Sramana Mitra: Right now, we don’t have any visibility into how you built the business. I understand that you opened offices here and there, but I need mechanics of how you built the business. You built your product on top of SAP. Was SAP helping you generate leads in the oil and gas industry or were you generating the leads? What was the sales and pricing strategy? What was the competitive landscape?
Jory Lamb: When we first entered the market in Canada, we did a series of toolbox practice. We invited people from the industry to come see what our product could do. We had about 80 to 100 attendees. We closed 17 clients in 2006. 17 clients in the early days would be a week-long engagement. When you’re putting in SAP, these engagements can be months. What happened to us was we never anticipated the success we might have. 2006, in particular, was our best year and was followed by our toughest year ever. What we took away in 2007 was, it’s really important to have the staff before the business. In that particular instance, we had the business way before the staff. It was painful for everyone. But we got through it.

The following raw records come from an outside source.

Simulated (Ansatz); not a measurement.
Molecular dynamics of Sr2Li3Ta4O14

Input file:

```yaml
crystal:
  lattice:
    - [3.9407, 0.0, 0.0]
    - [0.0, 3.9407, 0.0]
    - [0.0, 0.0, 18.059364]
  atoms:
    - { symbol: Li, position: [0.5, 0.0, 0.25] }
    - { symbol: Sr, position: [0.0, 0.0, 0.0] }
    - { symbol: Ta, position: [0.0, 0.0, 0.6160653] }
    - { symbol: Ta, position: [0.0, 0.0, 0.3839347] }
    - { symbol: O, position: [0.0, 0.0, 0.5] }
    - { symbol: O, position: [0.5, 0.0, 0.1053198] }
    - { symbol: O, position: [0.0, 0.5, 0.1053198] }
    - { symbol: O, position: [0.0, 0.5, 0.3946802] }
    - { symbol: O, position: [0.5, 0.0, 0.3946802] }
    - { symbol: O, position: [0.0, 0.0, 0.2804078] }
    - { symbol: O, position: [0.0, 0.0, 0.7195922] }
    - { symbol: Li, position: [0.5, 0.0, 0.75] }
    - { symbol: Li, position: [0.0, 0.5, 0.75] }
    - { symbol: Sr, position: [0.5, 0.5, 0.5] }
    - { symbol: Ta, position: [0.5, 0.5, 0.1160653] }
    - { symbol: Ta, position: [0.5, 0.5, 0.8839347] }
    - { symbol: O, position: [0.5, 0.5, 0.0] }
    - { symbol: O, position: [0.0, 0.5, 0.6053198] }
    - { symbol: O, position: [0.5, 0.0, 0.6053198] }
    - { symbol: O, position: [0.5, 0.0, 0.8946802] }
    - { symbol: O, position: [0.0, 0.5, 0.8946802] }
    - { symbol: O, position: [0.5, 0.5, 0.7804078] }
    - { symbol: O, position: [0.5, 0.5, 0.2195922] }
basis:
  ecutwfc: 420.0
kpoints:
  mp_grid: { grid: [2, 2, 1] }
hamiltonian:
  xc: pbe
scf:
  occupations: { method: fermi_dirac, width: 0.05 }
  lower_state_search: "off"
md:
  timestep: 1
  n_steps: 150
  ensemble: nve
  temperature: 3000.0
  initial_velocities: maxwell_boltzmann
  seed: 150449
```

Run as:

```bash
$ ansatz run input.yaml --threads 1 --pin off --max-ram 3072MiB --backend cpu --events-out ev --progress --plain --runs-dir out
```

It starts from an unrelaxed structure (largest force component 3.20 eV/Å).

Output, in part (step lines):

In 2007, we were selling direct. We were a license maintenance model. I made a conscious decision in 2007 that we needed to get into the US market. The opportunity in the US was a magnitude of the opportunity in Canada. I really felt exposed. Knowing the cyclical nature of the industry, if things didn’t go well in Canada, we would really suffer. Not knowing everything about entering the market, we decided to enter into Denver. We set up shop in Denver in late 2006 and began marketing the product. We had some success. We had SAP supporting us both in Canada and the US. We had our own lead generation activity. At that time, cold calling was the way we were generating leads. By mid-2007, we had five US clients. But that wasn’t fast enough for me. I felt like it was taking too long. We went out and bought some other SAP partners and took over their practices. Specifically, we bought out SAP partners in Denver and in Dallas. We did that in 2007.
Sramana Mitra: How did you do that? Where did the money to do that come from?
Jory Lamb: By selling out these other businesses. Everything was self-funded. $12,000 turned into, over the course, a few million. The few million allowed us to pay for the development of the software. That also allowed us to transact on some small businesses and take over their SAP practice.
Sramana Mitra: These were one or two-people shops that you basically brought under your umbrella. It was, what we have come to call, acqui-hiring in the Silicon Valley terminology.
Jory Lamb: That’s right. The acqui-hiring had clients. I don’t know if that’s also part of acqui-hiring.
Sramana Mitra: It could be.
Jory Lamb: We had instant momentum and instant credibility. We had reference clients and we were off to the races. In the US, we were successful in 2010. We had entered in 2006 and did $60,000 top-line. In 2007, we did $600,000 in revenue and by 2008, we did $1.5 million. We were growing pretty rapidly.
Sramana Mitra: These guys that you acqui-hired, were they also experts in the oil and gas area?
Jory Lamb: No, they weren’t. They were more experts on ERP. We have the expertise in oil and gas back in Calgary. Things have changed since then. In the early days when we hired them, what we really wanted was the clients because we needed something to help pay for the infrastructure of moving in to the US.
Sramana Mitra: These clients that you got out of the acqui-hire were not oil and gas clients. They were random generic SAP clients.
Jory Lamb: We had some oil and gas services clients. That was part of the catalyst for buying them. We had everything for a period of time. It didn’t last too long. We had furniture manufacturers, dog food makers to guys who sell beads online.
Sramana Mitra: When you brought these guys into your company, the outbound sales process became focused on oil and gas.
Jory Lamb: That’s all we’ve ever focused on with this product. Once we built enough critical mass, we sold off back to the SAP partners of these other clients. For the one in Dallas, we spent $120,000 for a handful of clients and staff. We made it back in seven months. It was literally good fortune to go into the US because prices for labor, steel, and manufacturing products in Canada were getting out of hand due to the boom in the oil and gas industry. During 2007 to 2008, capex budget for Canada was cut from $3 billion to $750 million. All the air came out of the balloon in Canada but we continued to grow because we were in the US. The US business continued to pick-up. We were able to diversify our risk. Because we were so focused on a vertical, our risk portfolio was all around that industry. We were able to divert our risk through geography.